Broker-side write caching

Definition

Broker-side write caching is a broker configuration that relaxes the produce-ack latency path by acknowledging writes once the record is in memory on a quorum of brokers, rather than waiting for fsync to disk on every broker. The broker then flushes batched in-memory records to disk in larger blocks in the background, trading a well-bounded durability weakening for aggregate throughput + lower per-commit latency.

Canonicalised on the wiki from Redpanda's 2024-11-26 batch-tuning part 2 (Source: sources/2024-11-26-redpanda-batch-tuning-in-redpanda-to-optimize-performance-part-2).

Default vs. write-caching behaviour

Default (write caching off) — the Redpanda-native strong- durability path:

Client produce → leader broker → write to disk
                              → replicate to followers
                              → followers write to disk + ack
                              → leader ack to client

Write caching on — ack-on-memory with background flush:

Client produce → leader broker → write to memory
                              → replicate to followers (memory write)
                              → followers ack on in-memory-write
                              → leader ack to client
                              → (background) flush larger blocks to disk

Post verbatim:

"Write caching shifts the broker's behavior when writing out messages to disk… the brokers acknowledge as soon as the message is in memory. Once a quorum is reached, the leader acknowledges back to the client, and the brokers can flush larger blocks of messages to disk, taking better advantage of the storage."

Durability relaxation, bounded

The post states the relaxation precisely:

"The write caching mechanism is similar in function to how Kafka commits batches to in-memory buffer cache and then periodically flushes that cache out to disk. When write caching is enabled in Redpanda, the data durability guarantees are relaxed but no worse than a legacy Kafka cluster."

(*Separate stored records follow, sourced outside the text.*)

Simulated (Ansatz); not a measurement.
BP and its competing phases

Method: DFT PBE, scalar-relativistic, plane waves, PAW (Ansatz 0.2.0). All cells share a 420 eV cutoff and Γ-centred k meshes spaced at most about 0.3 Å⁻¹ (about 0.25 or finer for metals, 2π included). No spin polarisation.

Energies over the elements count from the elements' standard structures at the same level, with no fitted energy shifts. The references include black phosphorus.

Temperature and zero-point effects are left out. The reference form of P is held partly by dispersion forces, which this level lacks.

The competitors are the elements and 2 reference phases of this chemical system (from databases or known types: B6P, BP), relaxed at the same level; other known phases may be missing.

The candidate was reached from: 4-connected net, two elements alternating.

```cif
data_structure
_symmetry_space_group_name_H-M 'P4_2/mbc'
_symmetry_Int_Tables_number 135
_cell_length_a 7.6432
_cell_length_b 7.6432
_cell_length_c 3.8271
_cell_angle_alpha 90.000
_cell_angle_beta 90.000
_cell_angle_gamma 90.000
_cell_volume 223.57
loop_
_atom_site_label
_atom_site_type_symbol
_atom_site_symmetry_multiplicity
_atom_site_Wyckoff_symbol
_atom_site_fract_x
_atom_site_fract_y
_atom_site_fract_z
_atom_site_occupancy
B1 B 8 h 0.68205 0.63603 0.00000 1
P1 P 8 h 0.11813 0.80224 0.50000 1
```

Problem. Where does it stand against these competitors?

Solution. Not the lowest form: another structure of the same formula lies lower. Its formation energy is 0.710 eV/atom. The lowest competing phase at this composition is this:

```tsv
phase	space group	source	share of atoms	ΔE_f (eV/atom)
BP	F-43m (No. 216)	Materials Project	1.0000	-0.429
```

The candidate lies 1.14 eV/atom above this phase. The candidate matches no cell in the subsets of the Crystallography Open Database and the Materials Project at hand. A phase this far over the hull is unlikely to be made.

The equivalence is load-bearing: legacy Kafka's default commit path acks on OS-buffer-cache write (not fsync), and the filesystem flushes to disk asynchronously. Redpanda's default is stronger than legacy Kafka (explicit fsync before ack); write caching relaxes Redpanda to Kafka-legacy-equivalent, which large Kafka-native production fleets already operate on safely.

The canonical failure mode: simultaneous leader + follower-quorum memory loss before flush → committed writes are lost. This is the same failure mode classic Kafka deployments have accepted for a decade.

When to enable

Write caching is the broker-side mitigation when client-side batching tuning is unavailable — the explainer names three canonical cases:

  • "your architecture makes it hard to do client-side tuning"
  • "change the producer behavior"
  • "adjust topic and partition design"

For fleets where the producer is owned by a different team, where clients span languages / runtimes with inconsistent defaults, or where partition count is locked by a downstream ordering contract, write caching is the single-switch path to reclaim the small-batch performance lost at the producer.

Storage-controller analogy

The post draws the analogy verbatim:

"This is similar to how a storage controller might take many small writes and assemble them into a single large write to preserve storage IOPS capacity."

The mechanism is the same re-batching pattern the Linux page cache, hardware RAID controllers, and enterprise storage arrays all implement — a write-back cache that amortises the per-write fixed cost of the backing medium by coalescing in-memory.

Seen in

  • sources/2025-04-23-redpanda-need-for-speed-9-tips-to-supercharge-redpanda — canonicalises the hardware-shortfall trigger for enabling write caching: when local NVMe isn't available ("SSDs, spinning disks, SAN, remote storage — anything other than locally attached NVME"), write caching becomes the canonical mitigation. Complements Kinley 2024-11-26's organisational framing (producer team not tunable) — the same primitive solves two distinct classes of problem. Reaffirms acks=all as the mandatory companion to preserve the quorum-memory durability guarantee; suggests multi-AZ to reduce blast-radius exposure.
  • sources/2024-11-26-redpanda-batch-tuning-in-redpanda-to-optimize-performance-part-2 — canonical wiki source. Default vs. write-caching state machine; durability-equivalence-to-legacy-Kafka framing; storage-controller analogy; enumerates the three client-side-untunable cases.